Banyan Seeds:  Ficus Benghalensis, also known as banyan tree, is a notable tree from the area around India, Bangladesh and Sri Lanka. It is a member of the fig family and is also related to the rubber plant (ficus elastica). One of the largest trees on earth in terms of overall size, it has long been valued as a shade tree. Indoors, it is commonly grown as a bonsai plant. The banyan tree was traditionally a place for travelers and merchants to rest and sell goods. These merchants, called banias, eventually gave way to the name banyan. The banyan tree can reach up to 100 feet in height and stretch several acres in width. The trees can live long lives, forming huge winding trunks and sprouting aerial shoots. It is considered sacred in India and Pakistan because its ever-extending branches symbolise eternal life. The banyan tree also appears in a number of other spiritual and mythological contexts and can be found growing around the temples of Angkor Wat in Cambodia.

Skateboard marker beads:  Made by James and Stacey at SESHNOTSTIGMA, these beads are hand-crafted from, you guessed it, recycled skateboards in Yorkshire, UK!  Each of their designs is created with the same passion and energy that each original skateboard was created and destroyed with. Their Etsy shop is bursting with the most unique and awesome mini pieces of art, that are a symbol of strength, endurance, solidarity and honour for all who are blessed to own a piece. ‘We want each person who wears SESH to reflect upon their own battles, however big or small these may seem to others. They need to look back to the place when they were perhaps at their weakest and remember how this time gave them the strength they possess today.’  So inspiring!

Coconut separator beads (between the recycled skateboard beads on either side):  These have been upcycled from a necklace that I bought from a charity shop way back when I first started creating mala beads.  I’ve held onto them for a long time, knowing that they would be useful one day.

Czech glass beads:  The beautiful deep red, beads behind the neck come directly from the manufacturer in the Jablonec and Nisou area of the Czech Repulic.  This area is renowned for its glass work and has been in industry for over 100 years.  I wanted the red to reflect the blood connection with have with both nature and each other.

Bamboo knotting cord:  The knotting cord I’ve used in this piece is made entirely from sustainably-sourced, panda-friendly bamboo cotton.  I’ve used a traditional knotting technique on this piece to ensure that the knots are strong and sturdy enough for your meditation practice.

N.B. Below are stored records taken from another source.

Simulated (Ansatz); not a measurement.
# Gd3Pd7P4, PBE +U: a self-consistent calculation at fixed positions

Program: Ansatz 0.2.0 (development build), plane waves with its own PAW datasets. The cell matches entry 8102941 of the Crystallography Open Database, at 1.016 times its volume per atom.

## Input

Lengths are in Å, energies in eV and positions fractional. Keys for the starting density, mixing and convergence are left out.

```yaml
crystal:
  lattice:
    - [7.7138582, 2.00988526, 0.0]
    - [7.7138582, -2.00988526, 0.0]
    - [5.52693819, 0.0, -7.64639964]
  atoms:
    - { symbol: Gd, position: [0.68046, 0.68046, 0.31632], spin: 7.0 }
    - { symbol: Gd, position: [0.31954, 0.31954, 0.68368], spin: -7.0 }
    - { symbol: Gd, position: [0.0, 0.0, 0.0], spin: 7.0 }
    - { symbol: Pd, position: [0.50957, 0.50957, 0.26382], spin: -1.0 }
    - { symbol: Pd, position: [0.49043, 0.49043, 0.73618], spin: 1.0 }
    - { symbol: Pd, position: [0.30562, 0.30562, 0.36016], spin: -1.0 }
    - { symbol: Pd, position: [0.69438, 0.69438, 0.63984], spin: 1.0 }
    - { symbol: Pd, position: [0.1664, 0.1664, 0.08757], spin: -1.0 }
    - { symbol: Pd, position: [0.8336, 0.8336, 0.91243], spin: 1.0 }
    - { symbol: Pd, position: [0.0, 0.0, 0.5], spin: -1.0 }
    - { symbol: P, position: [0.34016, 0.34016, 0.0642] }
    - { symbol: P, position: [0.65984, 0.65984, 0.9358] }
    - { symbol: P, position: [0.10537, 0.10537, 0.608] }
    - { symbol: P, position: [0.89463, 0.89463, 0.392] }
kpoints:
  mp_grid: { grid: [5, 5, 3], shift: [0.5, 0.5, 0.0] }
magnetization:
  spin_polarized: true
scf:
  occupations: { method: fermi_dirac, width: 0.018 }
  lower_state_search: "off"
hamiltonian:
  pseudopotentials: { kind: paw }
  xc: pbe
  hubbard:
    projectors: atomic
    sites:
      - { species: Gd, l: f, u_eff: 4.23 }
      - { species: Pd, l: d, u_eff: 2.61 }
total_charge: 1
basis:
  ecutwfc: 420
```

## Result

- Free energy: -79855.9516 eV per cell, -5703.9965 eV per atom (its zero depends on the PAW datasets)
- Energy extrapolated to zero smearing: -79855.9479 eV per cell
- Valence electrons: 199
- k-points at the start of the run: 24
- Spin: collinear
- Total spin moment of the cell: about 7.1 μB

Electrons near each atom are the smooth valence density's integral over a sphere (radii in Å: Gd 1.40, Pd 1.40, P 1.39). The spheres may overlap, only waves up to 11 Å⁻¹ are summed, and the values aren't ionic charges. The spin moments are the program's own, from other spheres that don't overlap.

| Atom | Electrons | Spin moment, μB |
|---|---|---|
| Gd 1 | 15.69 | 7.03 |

rPET Tassel:  The tassel is made entirely from rPET, a fabric created entirely from recycled plastic bottles.  It brings me so much joy use this material, knowing that something seemingly ‘useless’ can be turned into something beautiful, and that thousands of bottles are taken out of the ecosystem and literally re-cycled into a new one.  We can find the sacred in the every day, creating beauty where there may previously have been none.